Robert Emslie June 15, 2017 Thursday Trivia 2 Comments

Welcome to Thursday Trivia where we offer up a historical automotive trivia question and you try and solve it before seeing the answer after the jump. It’s like a history test, with cars! 

This week’s question: What Porsche model was nicknamed “Baby?” 

If you think you know the answer, make the jump—or for those of you on mobile, just scroll on down—and see if you’re right.

The Fédération Internationale de l’Automobile announced their Group 5 racing class in 1966 with regulations demanding that entrants across its four categories be restricted to limited production models only. That was good news for rich people wanting to drive what was basically a race car on the street, but it limited manufacturer participation to those who cold afford to crank out a couple dozen of the cars to qualify as “production.”

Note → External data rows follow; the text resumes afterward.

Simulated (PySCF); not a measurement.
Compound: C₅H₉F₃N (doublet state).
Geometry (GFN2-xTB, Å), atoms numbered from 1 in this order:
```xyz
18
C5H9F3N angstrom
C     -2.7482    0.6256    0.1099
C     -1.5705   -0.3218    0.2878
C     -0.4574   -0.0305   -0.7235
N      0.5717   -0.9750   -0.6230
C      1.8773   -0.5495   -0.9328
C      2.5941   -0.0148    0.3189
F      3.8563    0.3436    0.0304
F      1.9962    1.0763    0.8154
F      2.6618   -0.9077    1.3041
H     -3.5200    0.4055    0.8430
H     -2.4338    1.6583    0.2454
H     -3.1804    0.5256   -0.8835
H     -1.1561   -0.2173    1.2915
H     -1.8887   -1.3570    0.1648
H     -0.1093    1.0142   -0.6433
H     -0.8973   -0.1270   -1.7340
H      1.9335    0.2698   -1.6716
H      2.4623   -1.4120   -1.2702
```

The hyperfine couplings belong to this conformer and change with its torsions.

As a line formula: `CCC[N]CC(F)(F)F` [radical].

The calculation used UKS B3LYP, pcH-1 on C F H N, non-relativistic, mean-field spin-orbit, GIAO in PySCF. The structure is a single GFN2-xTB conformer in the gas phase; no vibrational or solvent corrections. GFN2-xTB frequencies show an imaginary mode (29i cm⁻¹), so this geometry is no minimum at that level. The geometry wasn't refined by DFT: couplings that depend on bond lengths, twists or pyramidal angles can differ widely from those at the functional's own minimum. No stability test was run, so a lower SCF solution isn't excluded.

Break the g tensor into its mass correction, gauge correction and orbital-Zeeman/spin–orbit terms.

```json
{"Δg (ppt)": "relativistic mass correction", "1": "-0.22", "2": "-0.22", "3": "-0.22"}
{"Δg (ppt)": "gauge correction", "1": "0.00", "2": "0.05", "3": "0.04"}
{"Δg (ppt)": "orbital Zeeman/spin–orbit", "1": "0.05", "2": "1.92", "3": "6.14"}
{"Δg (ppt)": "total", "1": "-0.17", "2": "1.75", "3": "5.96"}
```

In 1970 the FIA switched Group 5 to what had been Group 4 Sports Cars regulations, but kept the 25-car minimum production requirements as well as the five-litre cap on engine displacement for the top category within the class.

The rules were changed once again in 1972, aligning Group 5 with the regulations for what had previously been Group 6 Prototype Sports Cars. That lasted until 1976 when the FIA switched group 5 to a formula that allowed for extensively modified cars that had been homologated for Groups 1 through 4. Basically the only parts that couldn’t be tossed and replaced were the doors, roof, and engine cover.

Those rules resulted in Porsche’s wild 935 racer, a car that went on to become one of Porsche’s most successful racers of all time. Debuting initially as a factory racer, the 935 and its Group 6 936 cousin soon became available for customers to buy. The cars also raced in IMSA, DRM and WSC series, winning at pretty much every major race at least once over the course of its career.

The 935 became Porsche’s Swiss Army Knife as well, as the company modified it to compete in other classes, seeking dominance there as well. One of those was the under-2-litre class in the DRM series. That effort ended up earning an endearment for a particular version of the 935, based on its tiny but powerful engine. 

From Supercars.net:

The 935 ‘Baby’, based on the successful 935 Group 5 race sports car, was created in 1977, after only four months of development,, specifically for entries in the small division (up to 2000cc) of the German Sports Racing Championship. Compared to the Group 5 car, this little 935 had a six cylinder turbo engine of 370bhp, reduced to a displacement of 1.4-litres. A thorough diet helped ‘Baby’ meet the minimum weight of 750kg as dictated by the rules.

As we all know from Dirty Dancing (the original not the dreck TV remake), nobody puts baby in the corner, but Porsche did just that with the 935/777 2.0. The car competed in only two races, setting the pole and winning the second, the 1977 German Grand Prix at the Hockenheimring with Jackie Ickx at the wheel. Having proven that they could win when and where they wanted to, Porsche then retired “Baby” to the Porsche museum, where it remains today.

Image: Supercars.net

 

  • outback_ute

    Thanks Robert, I hadn’t heard of this one before. It is nearly surprising that they didn’t use a 4-cyl engine for just 1.4 litres!

    • Monkey10is

      …well they COULD have used a four cylinder engine (keeping the turbos of course),
      …they COULD have move the engine forwards of the rear axle for better weight distribution,
      …they COULD have charged less for this version,
      …they COULD have called it ‘Cayman’.

      But then they would have had to slow it down so that it wasn’t quicker than a 911. And that would have destroyed the whole point.